Amy Reed works part-time as a PR person for a tech start-up, run by her college roommate’s nineteen-year-old son, in Palo Alto, California. Donny is a baby genius, a junior at Stanford in his spare time. His play for fortune is an algorithm that may allow people access to their "multiverses"—all the planes on which their alternative life choices can be played out simultaneously—to see how the decisions they’ve made have shaped their lives.

Donny wants Amy to be his guinea pig. And even as she questions Donny’s theories and motives, Amy finds herself unable to resist the lure of the road(s) not taken. Who would she be if she had made different choices, loved different people? Where would she be now?

Amy’s husband, Dan—an unemployed, perhaps unemployable, print journalist—accepts a dare of his own, accompanying a seductive, award-winning photographer named Maryam on a trip to Fukushima, the Japanese city devastated by tsunami and meltdown. Collaborating with Maryam, Dan feels a renewed sense of excitement and possibility he hasn’t felt with his wife in a long time. But when crisis hits at home, the extent of Dan’s betrayal is exposed and, as Amy contemplates alternative lives, the couple must confront whether the distances between them in the here and now are irreconcilable.

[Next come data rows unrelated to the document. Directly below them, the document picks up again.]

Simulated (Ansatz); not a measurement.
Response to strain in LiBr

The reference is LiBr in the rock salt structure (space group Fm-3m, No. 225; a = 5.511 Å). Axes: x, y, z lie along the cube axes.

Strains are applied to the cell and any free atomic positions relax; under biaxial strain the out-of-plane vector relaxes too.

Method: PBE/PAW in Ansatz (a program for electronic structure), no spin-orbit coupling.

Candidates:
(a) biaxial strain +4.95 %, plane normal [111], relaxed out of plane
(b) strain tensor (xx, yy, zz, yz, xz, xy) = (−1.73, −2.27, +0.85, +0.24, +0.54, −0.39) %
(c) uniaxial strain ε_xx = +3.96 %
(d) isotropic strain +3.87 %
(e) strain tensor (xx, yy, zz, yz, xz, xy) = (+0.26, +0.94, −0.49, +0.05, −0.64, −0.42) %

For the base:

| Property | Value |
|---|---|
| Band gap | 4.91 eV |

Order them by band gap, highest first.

Taking place over three non-consecutive but vitally important days for Amy, Dan, and their three sons, Come with Me is searing, entertaining, and unexpected—a dark comedy that is ultimately both a deeply romantic love story and a vivid tapestry of modern life.

Review: I received an uncorrected proof copy of this novel from HarperCollins.

Amy is a frustrated mother of three who works part-time for her college roommate's college-aged son in Palo Alto, California. Her boss Donny is exploring ways to allow people to access paths their lives might have taken had they made different choices through a type of virtual reality technology and is using Amy as his test subject. Meanwhile, Amy's husband Dan is an unemployed journalist and their marriage has taken significant hits due to his layoff and the stress of their three sons. Without telling his wife, Dan travels to Japan to explore his interest in a photographer and to see if he can find passion in a writing assignment again. 

There was a lot going on in this novel including marital drama, professional angst, teenage drama and tragedy, the tech industry, journalism, sci-fi exploration of alternate life routes, learning differences, parenting challenges, global crises, and more. Based on the novel's description, I anticipated that Donny's exploration of 'multiverses' would figure more heavily into the novel, but really that was one thread of the novel, with the majority being a family drama focused on Amy, Dan, and their children's struggles. Donny's technology does help Amy explore what might have been if she hadn't married Dan but the few scenes feel so background to the main storyline as to make them feel like random non-sequiturs. 

A lot of the characters in this novel aren't particularly likeable. In particular, I found Donny, Maryam, and Dan distasteful in different ways. For that matter, Amy herself wasn't particularly likeable. She seems resentful of her children and her job, spends most of her time running to escape her family, and is only really praised by other characters for being attractive. While the writing was well done, I did feel like the multiple threads of this novel didn't fully come together into a cohesive and meaningful conclusion but were left dangling just as they were haphazardly introduced. An interesting premise with relevant topics that fell short of my expectations.